Tuesday, October 26, 2004

Editing in LAB Color Space (Part I)

On Sunday I was working with Wayne from my Photography class. We were sitting at his computer, sharing our Photoshop techniques with each other. He was going through his process, demonstrating on a sample image, and when he went to sharpen, he switched into LAB color mode, applied unsharp mask, and switched back to RGB. Seemed odd to me, so I pressed for details. He didn't seem exactly sure why to do it, but he had read it in a book and knew it had some sort of advantange.

So I went home and started digging for information on LAB mode. It seems there isn't all that much info on it, and the info available is mostly several years old (almost like it is a technique that was forgotten). However, the available information seemed to indicate that there were advantages in working in LAB mode. LAB mode consists of 3 channels. Instead of 3 color channels (Red Green Blue) like RGB mode, LAB mode consists of a Luminosity channel, which contains the intensity information (brightness/darkness), and two color channels A and B, which contain information on color tinting (Red vs. Green and Blue vs Yellow) but no color intensity information. Because the color information is distinctly separated from the intensity (or luminosity) information, that makes it ideal for making adjustments in which we only want to adjust intensity without introducing any color shifting.

The way unsharp masking works on an image is to increase the apparent contrast at edges. It does this by making the edge of the dark object even darker, and the edge of the light object even lighter. In this process, all we want to adjust is the intensity, not the color, so it made sense that unsharp masking would be an ideal adjustment to be applied to the L channel of a LAB mode image.

I started doing some experiments, and the advantages of LAB sharpening quickly became obvious. In sharpening, you inevitably end up with halos (the halos are what create the appearance of extra sharpness). Unfortunately, in places where you have differing colors you often end up with color tinting in those halos, and that is often very noticable. However, performing the same level of sharpening on the L channel of a LAB mode image results in halos with no color tinting. The images below demonstrate this.
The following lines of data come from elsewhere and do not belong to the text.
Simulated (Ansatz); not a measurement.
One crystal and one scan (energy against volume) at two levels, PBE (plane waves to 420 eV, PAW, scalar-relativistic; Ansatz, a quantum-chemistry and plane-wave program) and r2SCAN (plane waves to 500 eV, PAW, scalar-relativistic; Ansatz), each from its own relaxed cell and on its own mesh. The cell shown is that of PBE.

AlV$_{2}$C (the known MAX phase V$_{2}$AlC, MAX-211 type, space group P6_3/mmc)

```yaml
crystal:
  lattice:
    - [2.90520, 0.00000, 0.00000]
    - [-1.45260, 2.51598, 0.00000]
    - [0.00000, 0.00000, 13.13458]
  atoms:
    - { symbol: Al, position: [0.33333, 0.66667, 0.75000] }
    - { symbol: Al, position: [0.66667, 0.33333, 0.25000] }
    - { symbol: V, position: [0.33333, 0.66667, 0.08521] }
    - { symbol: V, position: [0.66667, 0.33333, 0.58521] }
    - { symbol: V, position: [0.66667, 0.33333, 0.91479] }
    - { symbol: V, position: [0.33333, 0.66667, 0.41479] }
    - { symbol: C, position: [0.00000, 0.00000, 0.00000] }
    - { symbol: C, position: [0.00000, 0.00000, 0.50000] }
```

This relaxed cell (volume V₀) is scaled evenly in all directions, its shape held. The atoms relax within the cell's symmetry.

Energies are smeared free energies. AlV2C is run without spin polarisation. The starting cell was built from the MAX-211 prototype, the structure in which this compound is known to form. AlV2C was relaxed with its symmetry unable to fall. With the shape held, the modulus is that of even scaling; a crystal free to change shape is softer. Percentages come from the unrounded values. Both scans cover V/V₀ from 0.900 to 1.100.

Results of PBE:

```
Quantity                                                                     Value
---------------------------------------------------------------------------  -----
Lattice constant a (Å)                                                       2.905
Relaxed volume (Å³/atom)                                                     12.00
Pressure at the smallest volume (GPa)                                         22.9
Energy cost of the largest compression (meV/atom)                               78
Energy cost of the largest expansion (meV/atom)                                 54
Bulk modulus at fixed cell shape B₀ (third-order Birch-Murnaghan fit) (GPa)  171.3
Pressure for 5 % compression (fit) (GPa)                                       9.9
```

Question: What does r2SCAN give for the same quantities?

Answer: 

Sharpening Comparison - 1x magnification



Sharpening Comparison - 4x magnification



In the above images, you can see in frames 2 and 3, where the unsharp masking was applied in RGB mode, there is a purple tint to the halo where the white and yellow sections meet. However, in frames 4 and 5, where the same amount of unsharp masking was applied to the L channel of a LAB mode image, you can clearly see that the purple tinting is gone.

There are other advantages to working in LAB mode besides applying unsharp mask. Adjusting levels can often be done better here, its easy to remove purple fringing (chromatic abberation), sometime noise removal is easier, and you can even do some fun special effects. I'll provide some more information and samples in the next couple of days.